User:Andrei zene/Applications

From Apertium
Jump to navigation Jump to search

Accent and diacritics restoration by Andrei Zene, Apertium, 2011

Problem description Language translation is a very delicate problem, especially when we talk about chatting or searching the internet. The thing that makes it so delicate is that the user often doesn’t type in the diacritics or the accents. This makes Apertium unable to translate accurately words that normally would contain diacritics or accents. The aim of my project is to restore the diacritics and the accents, given an input text. This will help users to obtain the translation they need more quickly as they won’t have to type the diacritics and accents anymore and will also help Apertium to be able to integrate with instant messaging applications, search engines and other fields in which diacritics and accents are often mistyped.

Implementation plan I always thought that it’s good to know how the “wheel” was built and it is even fun to try to make a “wheel” by yourself but that is what you can do in your free time. When talking about a project that would probably be used in the whole world of maybe millions of users, I think you shouldn’t built the “wheel” again. That’s why I would like to use the charlifter project as a start point(charlifter has been trained and is able to restore the accents and diacritics for more than 100 languages). The implementation plan would consist of two stages: • Porting charlifter from Perl to C++ • Optimize the smoothing of the statistical models from the charlifter project on a language-by-language basis



Skills I am now a student in first year at Technical University of Cluj-Napoca, Computer Science department and through the years I developed the following skills: • C – I learned it in first semester in the faculty (I was already familiar with C++) • C++ - I learned it in high school • Algorithmical thinking – developed in the high school. • OOP – I developed some skills of OOP alone last year trying to make a spell-checker for the Romanian language(Dr. Text) for my final school project (2010). I participated with the spell-checker in a national open-source software applications contest (Infoeducatie) and it was ranked the 8th place out of 35. The spell-checker was written in C++. • Knowledge of linguistic issues – I came across with those when I made the spell-checker.

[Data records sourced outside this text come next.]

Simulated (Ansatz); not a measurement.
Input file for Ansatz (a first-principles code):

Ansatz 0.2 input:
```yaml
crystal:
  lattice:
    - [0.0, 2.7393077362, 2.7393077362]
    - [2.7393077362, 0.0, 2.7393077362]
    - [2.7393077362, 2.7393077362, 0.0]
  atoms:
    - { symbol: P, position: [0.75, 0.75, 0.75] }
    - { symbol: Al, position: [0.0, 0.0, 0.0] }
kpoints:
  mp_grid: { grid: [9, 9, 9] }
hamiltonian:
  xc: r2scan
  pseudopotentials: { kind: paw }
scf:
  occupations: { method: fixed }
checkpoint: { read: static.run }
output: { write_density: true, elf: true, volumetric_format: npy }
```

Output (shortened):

Native skills: • I can learn things quickly. At the time I started to make the spell-checker (February 2010) the only thing I knew was to write a console application in C++ and the Levenshtein distance algorithm. I did not have the smallest clue of how am I going to make it but I started to read and to work and in May my project was able to compete in the regional phase of the contest I wrote and qualified for the national phase. • Good at spelling. I don’t know how and why… maybe I inherited it from my parents, but until now I have learned three languages(Romanian, English, German) and I didn’t have problems with spelling at any of them. I admit that I have problems at grammar at English and German but when it comes to spelling … that’s my area. I think this is an important skill to have in a project like “Restoration of missing diacritics and accents”.


Skills I would like to develop in the close period: • Perl – I would like to learn Perl because I find it interesting and in order to be able to port the charlifter project to C++. • FST – This semester we started to learn about Finite State Automata at our Digital System Design course. I think this would help me to better understand the Finite state transducer. • Statistical restoration algorithms

Having all this skills and also with the help of the mentor, I think I will be able to finish my project succesfully.

Deliverables • The charlifter project will be optimized and integrated in Apertium. • Tests.

Timeline ProposalBefore 25th April o To get used with the Apertium and charlifter source code. • April 25 – May 30 o To familiarize myself with Perl and to code in Perl and to port parts of charlifter from Perl to C++. o To understand the algorithms behind charlifter. • May 30 – June 19 o I will take a break to learn and take my exams. During this period I will read the mailing list and will keep in touch with my mentor and if I have time I will try to code as much as my schedule allows me. • June 20 – July 5 o Hopefully I have passed all my exams and am free to code. o To finish porting charlifter from Perl to C++. o To integrate charlifter in Apertium o From now on until the end of summer: to code more hours/day to recover the time “lost” with the exams. • July 5 – July 15 o To test end evaluate. • July 16 – August 15 o To improve smoothing of the statistical models for as many languages as I can o This period also includes testing because I can’t know if I improved them without testing. • August 15 – August 22 o I kept a backup week for any unpredictable reason.

Non-Summer-of-Code plans My only non-Summer-of-Code plan is to pass all my exams of which I have written in the Timeline proposal.

Why should Google and Apertium sponsor this project? As a Romanian native speaker I have to admit that most of the Romanians don’t type the diacritics and I think this happens to other folks too. One reason of why Google and Apertium should sponsor this project is that it would bypass the diacritics and accents problem and would be of great use to users. Secondly, I think this project will highly increase the applicability of Apertium by making it able to integrate with Instant Messaging, IRC, Search Engines, Websites Translating, etc.